Part of the joy of reading novels about English public schools is the cricket. Any aficionado of P.G. Wodehouse knows this. It provides a rivalry in which our hero can be pitted against his adolescent nemesis and beat the stuffing out of him, or prove the villainy of one of the school's houses. Harry Potter is (or was, in its early years) in the same sort of genre, with the trifling addition of magic and a more or less epic battle of good against evil. And yet, even with magic at her disposal, J.K. Rowling can only come up with the complete waste of time that is Quidditch.
I start with the scoring, which is madly inflated. There is no point in the goals' being worth ten points, and the Snitch one hundred fifty. Now, with scores in the hundreds, the resemblance to cricket is more marked. But, where (with the exception of boundaries) cricketers must actually do something for these high scores, Quidditch requires almost nothing. In rugby, it is true that tries are worth five (or four) points, which is more than one, but still the score does not mount as ludicrously quickly.

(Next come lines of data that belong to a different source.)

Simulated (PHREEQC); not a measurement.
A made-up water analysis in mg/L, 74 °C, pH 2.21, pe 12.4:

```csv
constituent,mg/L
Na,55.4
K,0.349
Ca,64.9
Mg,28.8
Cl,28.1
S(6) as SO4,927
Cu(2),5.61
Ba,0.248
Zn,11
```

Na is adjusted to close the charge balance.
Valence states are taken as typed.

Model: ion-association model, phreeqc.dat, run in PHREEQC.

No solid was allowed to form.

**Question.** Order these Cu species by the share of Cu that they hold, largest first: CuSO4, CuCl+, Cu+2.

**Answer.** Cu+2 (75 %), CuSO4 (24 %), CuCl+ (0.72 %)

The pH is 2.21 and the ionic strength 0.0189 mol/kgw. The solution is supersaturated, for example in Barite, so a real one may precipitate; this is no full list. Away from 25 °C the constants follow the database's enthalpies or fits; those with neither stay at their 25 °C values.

Furthermore, the Snitch is clearly worth too much, even relative to the ten-point goals. It almost guarantees victory. We have our counter-example in Viktor Krum, but the absurdly long odds that the Weasley twins get clearly show that it is extremely rare for any team to lose if its Seeker has caught the Snitch. No other sport is as badly skewed to one skill player. Kevin Pietersen, David Beckham, Jerry Rice, Joe DiMaggio--not one has ever had such a massive effect for his team. The margins of victory are not as large, nor are they as consistent. I realize that the privileged position of the Seeker helps Harry to be the meteoric favorite of Gryffindor House, which helps the plot, but I submit that an occasional well-timed century or spot-kick would be far more suspenseful and effective.
Timing, also, is ill-considered. Cricket matches can be limited either by time or by fallen wickets, depending on the format. Almost all other sports are limited by time, or at least generally take about the same amount of time per match (e.g. baseball). To have no limit except the capture of the Snitch makes no sense. Especially taking into account the stupid point value of the Snitch, this is so arbitrary and so little dependent on any sustained skill of either team that it is meaningless as a measure of team quality.
The three hoops probably have the three stumps in cricket to thank for their provenance. They are largely defensible, as we can see, but this does not make them less silly. They function essentially as separate goals, which is an innovation unknown and undesirable.
It is clear that a house sport makes, or should make, the books more charming. It is probably true that a magical society would not play cricket, although with the closely parallel evolution of Muggle and magical Britain it only really makes sense that their sport would be much more akin to at least one of the major British sports than is Quidditch. This would be true and to be wished even if Quidditch were not so stupid. But, alas, it is.